The lowering of the write-off on student loans has made it “easier” to go ahead with a major expansion of lending, but critics warn that this relies on changes that create “a loss of trust” among students.
The government’s spending review, delivered by the chancellor George Osborne on 25 November, announced a headline cut in the Department for Business, Innovation and Skills’ budget of 17 per cent, or £2.4 billion in the period to 2019-20.
The spending review also announced that maintenance loans will be extended to part-time students, that loans for master’s students will be launched for 2016-17 (with students aged up to 60 eligible, dropping earlier plans to cap eligibility at 30) and that students taking second degrees in science subjects will become eligible for fee loans.
And it revealed that the government’s estimate of the write-off on student loans, known as the resource accounting and budgeting charge, will be lowered to “around 30 per cent”.

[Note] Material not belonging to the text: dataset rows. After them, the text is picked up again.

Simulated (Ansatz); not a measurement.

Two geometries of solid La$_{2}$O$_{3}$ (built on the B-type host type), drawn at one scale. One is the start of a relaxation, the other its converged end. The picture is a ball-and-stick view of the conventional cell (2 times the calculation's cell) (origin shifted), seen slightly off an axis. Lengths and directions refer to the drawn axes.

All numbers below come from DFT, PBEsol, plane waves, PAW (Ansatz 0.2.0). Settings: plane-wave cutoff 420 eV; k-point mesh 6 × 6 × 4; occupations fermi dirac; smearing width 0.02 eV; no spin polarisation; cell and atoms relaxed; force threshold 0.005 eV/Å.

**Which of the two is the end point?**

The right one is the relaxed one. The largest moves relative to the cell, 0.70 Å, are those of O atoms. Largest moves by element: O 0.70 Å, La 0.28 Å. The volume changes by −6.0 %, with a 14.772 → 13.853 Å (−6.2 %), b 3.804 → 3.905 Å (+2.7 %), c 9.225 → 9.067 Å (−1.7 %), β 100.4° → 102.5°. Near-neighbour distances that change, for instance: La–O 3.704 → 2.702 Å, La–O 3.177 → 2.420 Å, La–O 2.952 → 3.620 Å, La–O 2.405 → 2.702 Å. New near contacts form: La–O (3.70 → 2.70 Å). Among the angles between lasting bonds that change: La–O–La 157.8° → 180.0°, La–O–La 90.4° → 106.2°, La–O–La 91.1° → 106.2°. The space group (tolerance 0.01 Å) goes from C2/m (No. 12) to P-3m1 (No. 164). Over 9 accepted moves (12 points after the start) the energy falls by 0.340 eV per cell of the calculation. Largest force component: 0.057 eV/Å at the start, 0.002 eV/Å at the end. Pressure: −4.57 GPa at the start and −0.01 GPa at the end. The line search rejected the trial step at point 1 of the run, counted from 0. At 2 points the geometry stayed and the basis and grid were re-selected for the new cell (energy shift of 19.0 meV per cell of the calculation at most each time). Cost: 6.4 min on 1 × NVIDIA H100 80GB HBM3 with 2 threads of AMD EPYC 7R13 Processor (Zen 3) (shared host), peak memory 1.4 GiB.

The RAB estimate, currently at 45 per cent, has been a subject of long-running debate, with repeated increases bringing claims from critics that the loans system was unsustainable.
The lowering of the estimate is achieved by two factors. First, the spending review document confirmed that the government is pressing ahead with its controversial move to freeze the repayment threshold on loans at £21,000 until April 2021.
The move breaks the government’s original pledge that the threshold would be uprated in line with earnings. It is a retrospective change, meaning existing students and graduates who took out loans after 2012 will be forced to pay more.
Second, the discount rate – the government’s figure on how much it expects to discount future loan repayments taking into account factors such as its borrowing costs – is being lowered from 2.2 per cent above the retail prices index measure of inflation to 0.7 per cent above.
Emran Mian, director of the Social Market Foundation thinktank and formerly the lead civil servant on the Browne review, saw a link between this move and the expansion of loans to part-time, postgraduate and second-degree students.
Mr Mian said that the lowering of the RAB charge “makes it easier to have that expansion”, as the “fiscal impact” of the new loans is “significantly lower” now that the write-off estimate has been lowered.
He said of the discount rate change: “I’m glad that they’ve finally made the change. Now decisions can be made on the basis of a more accurate estimate on the long-term cost of student loans.”
But John Thompson, a higher education consultant who has written reports for the Higher Education Policy Institute, said that although freezing the repayment threshold – one factor in the lowering of the RAB charge – would improve “immediate financial sustainability”, it came “at huge cost in terms of the loss of trust” among current and potential future students.
And he noted that in a report on the summer Budget, when it was announced that the discount rate was under review, the Institute for Fiscal Studies said that any change would be “essentially an accounting ‘trick’”. The IFS said then that an adjustment “will not change the real resources going to students or universities; nor will it increase repayments from graduates. Instead, it means that future repayments will be valued more highly today.”
BIS spending cut ‘deeper than 17 per cent’
Cuts to the Department for Business, Innovation and Skills’ spending are arguably deeper than the headline spending review figure of 17 per cent.
BIS achieves the 17 per cent figure only once £900 million of additional apprenticeship income flowing into the department from the new apprenticeship levy, to be paid by employers, is taken into account.
There are suggestions that BIS officials have indicated privately that the cut in spending to 2019-20 is actually closer to 30 per cent.
BIS cuts worth at least £3.2 billion are identified in the Treasury’s spending review “blue book”. The savings affecting higher education are “over £2 billion” from the previously announced decision to scrap student maintenance grants and replace them with loans; £120 million from teaching grants; £165 million from Innovate UK by switching grants to loans; and £100 million from BIS administration.
On the teaching grant, the Treasury’s blue book says that funding for high-cost subjects will be “protected in real terms”. But the government will ask the Higher Education Funding Council for England to “retarget and reduce” student opportunity funding for disadvantaged and disabled students. There will also be “savings in other areas of the teaching grant”.
However, a spending review document later published by BIS goes further on student opportunity funding, saying that the intention is to “retarget and reduce by up to half”.
Given the fund is worth £380 million, this could produce a cut in the teaching grant of up £190 million.